At a time when the Telecom Regulatory Authority of India is grappling with the issue of unified licensing, the Confederation of Indian Industry has come out with a formula to deal with the crisis.

The CII has suggested setting a benchmark entry fee, based on the amounts paid by the fourth cellular operator.

Supporting the unification of telecom licences, the CII said the government should pursue a licensing regime that left little scope for interpretation by various interest groups.

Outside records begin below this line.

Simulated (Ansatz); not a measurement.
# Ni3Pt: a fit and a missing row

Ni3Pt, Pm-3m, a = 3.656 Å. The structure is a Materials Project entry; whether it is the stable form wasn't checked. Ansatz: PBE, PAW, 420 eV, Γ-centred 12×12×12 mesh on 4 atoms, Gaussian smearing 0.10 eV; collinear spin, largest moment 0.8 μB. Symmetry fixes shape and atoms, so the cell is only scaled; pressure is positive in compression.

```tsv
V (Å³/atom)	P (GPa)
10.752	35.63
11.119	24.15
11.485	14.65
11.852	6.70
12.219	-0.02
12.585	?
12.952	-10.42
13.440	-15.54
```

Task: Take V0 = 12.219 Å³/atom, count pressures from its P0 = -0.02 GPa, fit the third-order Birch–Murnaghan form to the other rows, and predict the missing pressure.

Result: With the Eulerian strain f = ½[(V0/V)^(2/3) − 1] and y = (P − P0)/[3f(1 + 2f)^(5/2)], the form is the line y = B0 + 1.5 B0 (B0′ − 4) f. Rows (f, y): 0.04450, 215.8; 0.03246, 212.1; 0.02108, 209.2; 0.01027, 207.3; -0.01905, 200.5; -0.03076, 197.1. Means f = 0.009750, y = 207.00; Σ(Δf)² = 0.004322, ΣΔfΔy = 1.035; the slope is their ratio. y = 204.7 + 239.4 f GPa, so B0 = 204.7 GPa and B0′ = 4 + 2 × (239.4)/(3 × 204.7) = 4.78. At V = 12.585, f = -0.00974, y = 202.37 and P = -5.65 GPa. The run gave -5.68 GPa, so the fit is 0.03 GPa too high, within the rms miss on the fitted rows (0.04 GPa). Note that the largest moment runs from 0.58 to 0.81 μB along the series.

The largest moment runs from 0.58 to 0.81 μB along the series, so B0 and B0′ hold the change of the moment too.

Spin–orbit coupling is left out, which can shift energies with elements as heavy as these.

According to the formula offered by Kishor Chaukar, chairman of the CII's telecom council, all basic operators who want to offer full mobility could be asked to pay the benchmark fee after deducting the licence fee already paid by them, while the existing cellular operators, who have already paid in excess of the benchmark, could be exempted from paying the annual licence fee for 2-3 years.

Similar packages can be worked out for those operators who want to get into long-distance operations.

Chaukar said the government, lenders, sponsors, promoters and the regulator must work out the benchmark fee to ensure a level playing field.

Chaukar said unification of telecom licences would create a level playing field among the operators.

"It is about time we get out of the straight-jacketed mindset where we have categorised operators by the service they offer. Technology is advancing fast and given the circumstances, convergence is the best solution. Of course, the issue of level playing field has to be addressed first," he added.

When asked about the fate of smaller operators in a converged regime, Chaukar, managing director, Tata Industries Ltd, said size did matter in telecom.

"If in the process smaller operators get affected due to competition, there is no way out. The gross cost of setting up a telephone line is Rs 15,000 to Rs 25,000, while the average annual revenue per user is just Rs 4,000.

"Therefore, if a company has to be viable, it has to get at least six million customers for which you need volumes of operations," he said.

Chaukar said it would only be a matter of time before the differentiation based on technology was gone and the consumer would not even know whether the service provider was using CDMA or GSM.

"It will be wrong to think that the 15 million existing mobile subscriber base is what will decide the future of the telecommunications market." In fact, it will be the 100 million users yet to happen who will decide the market," Chaukar said.